By Clement Nwoji, Abuja
04 October 2017   |   4:12 am
Currently, the Distribution Companies (DisCos) and TCN are increasing pressure for recapitalisation of the power sector for efficient service delivery.

Distribution Companies (DisCos) and TCN are increasing pressure for recapitalisation of the power sector for efficient service delivery.

Ahead of the forthcoming 6th Powering Africa: Nigeria 2017 Summit, with the theme: “Recapitalising Nigeria’s Power Sector,” expectations are high that solutions will be proffered in regards to nation’s energy problems and on how best to pull resources to adequately finance the power sector in quest of 20,000 megawatts (MW) by 2020.

This is particularly so with current generating capacity at about 6,803MW, and wheeling capacity of 6,700MW by the Transmission Company of Nigeria (TCN), far below the 20,000MW target expected in three years time.

The Summit is being hosted by the ECOWAS Regional Electricity Regulatory Authority (ERERA), with the support of the Senate Committee on Power, Steel and Metallurgy, and the Federal Ministry of Power, Works, and Housing in Abuja, from October 4-6, and being organised by EnergyNet Limited.

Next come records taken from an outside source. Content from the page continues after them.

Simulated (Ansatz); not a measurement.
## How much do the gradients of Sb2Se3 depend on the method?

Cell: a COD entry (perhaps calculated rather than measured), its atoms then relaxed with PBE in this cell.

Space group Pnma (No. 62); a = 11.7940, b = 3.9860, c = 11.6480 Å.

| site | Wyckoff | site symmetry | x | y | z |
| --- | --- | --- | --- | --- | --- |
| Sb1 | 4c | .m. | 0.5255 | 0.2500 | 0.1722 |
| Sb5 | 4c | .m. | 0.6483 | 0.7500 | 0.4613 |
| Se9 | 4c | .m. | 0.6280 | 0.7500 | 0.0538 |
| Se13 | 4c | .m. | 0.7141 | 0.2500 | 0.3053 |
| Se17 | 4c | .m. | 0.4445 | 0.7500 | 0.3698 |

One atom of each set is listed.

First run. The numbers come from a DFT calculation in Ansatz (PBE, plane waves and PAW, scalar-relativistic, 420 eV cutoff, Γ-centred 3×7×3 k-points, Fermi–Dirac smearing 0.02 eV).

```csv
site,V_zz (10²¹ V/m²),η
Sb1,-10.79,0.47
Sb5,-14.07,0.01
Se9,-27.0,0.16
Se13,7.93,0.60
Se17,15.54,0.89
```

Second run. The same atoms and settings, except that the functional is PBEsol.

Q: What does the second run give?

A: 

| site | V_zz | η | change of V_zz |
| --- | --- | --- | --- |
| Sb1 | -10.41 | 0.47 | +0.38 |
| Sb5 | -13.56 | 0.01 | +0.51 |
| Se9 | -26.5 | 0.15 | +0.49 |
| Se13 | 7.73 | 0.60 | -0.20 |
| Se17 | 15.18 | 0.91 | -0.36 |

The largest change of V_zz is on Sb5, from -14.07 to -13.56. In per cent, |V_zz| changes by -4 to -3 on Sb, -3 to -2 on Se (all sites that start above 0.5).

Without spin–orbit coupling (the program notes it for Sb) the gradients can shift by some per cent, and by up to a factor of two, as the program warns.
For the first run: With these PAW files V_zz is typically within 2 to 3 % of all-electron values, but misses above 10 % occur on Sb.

Majority of Nigerians residing in off-grid communities and villages are currently without access to electricity, where solar power is scarcely provided, while those on-grid are uncertain of reliable supply due to dilapidated and ineffective transmission and distribution network infrastructure.

Also, Nigeria is most likely to take advantage of the summit to appeal to her West African neighbours to pay up the debts owed her for power already supplied. The CEB of Benin Republic and NIGELEC of Niger Republic owe Nigeria $101.46million and $14.45million respectively.

Currently, the Distribution Companies (DisCos) and TCN are increasing pressure for recapitalisation of the power sector for efficient service delivery.

The DisCos contend that the federal government has reneged on pre-privatisation agreements aimed at refinancing the power sector, and agreeing to cost reflective tariffs through the sector regulator, the Nigerian Electricity Regulatory Commission (NERC), to boast revenues for reinvestment in distribution infrastructure.

The TCN recently made case for an extraordinary tariff review for ensuring that Generation Companies (GenCos) are incentivised to provide sufficient spinning reserves and other ancillary services critical for managing the national grid.

The Executive Secretary, Association of Power Generating Companies (APGC), Dr. Joy Ogaji, complained that although the GenCos have the capacity of increasing generation to 24,000MW, but the TCN’s weak transmission network can only take 5,000MW, while the DisCos cannot take up to 5,000MW.

It is expected that investors will explore the opportunities and the gaps prevailing in Nigeria’s power, and pool resources for investment in critical areas of the sector.

The conference hopes to address issues around the Power Sector Recovery Programme (PSRP), approved by the Federal Executive Council, to boost the required high-quality and sustainable supply for Nigeria’s industrial and economic growth.